On January 19th Branch members attended the World Religion Day celebration sponsored by the Baha’is of Sammamish, WA, at Sammamish City Hall. It featured speakers from Islam, Baha’i, Buddhism, Christianity, and Hinduism who shared their faith traditions, and also music, including fine performances from the large Sammamish 1st Ward Choir of the Church of Jesus Christ of the Latter Day Saints as well as from David Walker. Some highlights:
Matt and Nancy Mihlon shared insights on “Awakening the Heart and Mind through Buddhist Practice” from the perspective of the American Zen tradition. While a person in sitting meditation may look disconnected from the world, this practice has a profound effect on how we are in the world. Acting as a mirror, it helps clarify life and so changes our re-actions to day-to-day situations, from human relationships to traffic jams. At the same time, Buddhism consists of moral practices. Among these are the Three Jewels, taking refuge in the Buddha, the Dharma or teachings, and the Sangha or community. In this context refuge can mean “throwing your-self wholeheartedly into something,” and the community can expand to include all sentient beings. There are also three pure precepts, vows to do no harm, to do good, and to actualize good for others. All these precepts remind us that we are not separate from others and in fact have no separate selfhood. Mindfulness or meditative practices help us notice in every moment when we are not abiding by the precepts and encourage us to gently change our direction so that we wish to become, and gradually do become, less self-centered and more at one with all.

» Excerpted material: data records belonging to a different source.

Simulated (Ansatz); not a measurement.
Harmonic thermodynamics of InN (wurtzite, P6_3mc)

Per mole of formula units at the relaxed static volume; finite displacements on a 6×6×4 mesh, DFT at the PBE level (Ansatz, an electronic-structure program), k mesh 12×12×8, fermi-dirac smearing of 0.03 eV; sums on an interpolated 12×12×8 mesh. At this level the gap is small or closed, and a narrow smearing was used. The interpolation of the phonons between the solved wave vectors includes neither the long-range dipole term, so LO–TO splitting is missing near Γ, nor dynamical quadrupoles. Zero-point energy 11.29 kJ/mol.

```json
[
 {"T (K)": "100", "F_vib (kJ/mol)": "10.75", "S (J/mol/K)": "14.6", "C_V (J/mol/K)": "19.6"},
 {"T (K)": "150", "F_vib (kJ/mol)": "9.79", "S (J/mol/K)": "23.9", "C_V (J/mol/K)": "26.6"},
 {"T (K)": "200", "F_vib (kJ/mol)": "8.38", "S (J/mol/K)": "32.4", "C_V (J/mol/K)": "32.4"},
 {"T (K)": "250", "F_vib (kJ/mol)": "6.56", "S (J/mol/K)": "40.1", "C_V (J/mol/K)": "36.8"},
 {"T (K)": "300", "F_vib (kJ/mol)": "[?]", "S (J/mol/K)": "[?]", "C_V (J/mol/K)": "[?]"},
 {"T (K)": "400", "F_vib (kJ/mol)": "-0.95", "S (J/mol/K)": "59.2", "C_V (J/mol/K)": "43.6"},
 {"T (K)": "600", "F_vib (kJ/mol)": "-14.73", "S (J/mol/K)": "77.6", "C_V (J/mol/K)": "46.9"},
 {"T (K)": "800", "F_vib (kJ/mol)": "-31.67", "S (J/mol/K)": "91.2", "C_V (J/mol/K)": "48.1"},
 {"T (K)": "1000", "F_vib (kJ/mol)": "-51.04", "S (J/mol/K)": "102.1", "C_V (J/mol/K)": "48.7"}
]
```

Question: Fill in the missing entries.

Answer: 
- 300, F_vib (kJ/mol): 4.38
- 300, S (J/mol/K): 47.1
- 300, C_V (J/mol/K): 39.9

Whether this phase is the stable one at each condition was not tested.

The Rev. Tom Kidd of St. Luke’s Lutheran Church in Bellevue spoke on “Christ and Christianity are Not the Same Thing.” He likened Christ to a wind, and each of us to sails. The objective is not institutions, but to catch the wind and sail. Christ doesn’t need Christianity, as God will do his work in the world irrespective. He noted four standards of righteousness in Christian scriptures: sacrifice in the earliest times; holiness or purity, in the laws of the Hebrew Bible; justice, in the prophets; and grace, revealed through Jesus as God taking human form. He raised the question: If God can put on flesh once, can he do it more than once? Some Christians find this question disturbing. Mystics from all traditions, he noted, seem to understand each other and get along; with theologians, it is quite the opposite. He ended with an episode from Matthew. After the Sermon on the Mount, a leper walked through the crowd toward Jesus. In those days lepers had to cry out a warning so others could avoid them because they were considered ritually impure. The punishment for lepers not crying out was to be stoned to death. The leper came up to Jesus and said, “If you are willing, you can make me clean.” Saying, “I am willing; be cleansed,” Jesus healed him. In this story the distinction between pure and impure persons no longer exists. Rev. Kidd ended by asking us to be sails that catch the wind that Jesus represents.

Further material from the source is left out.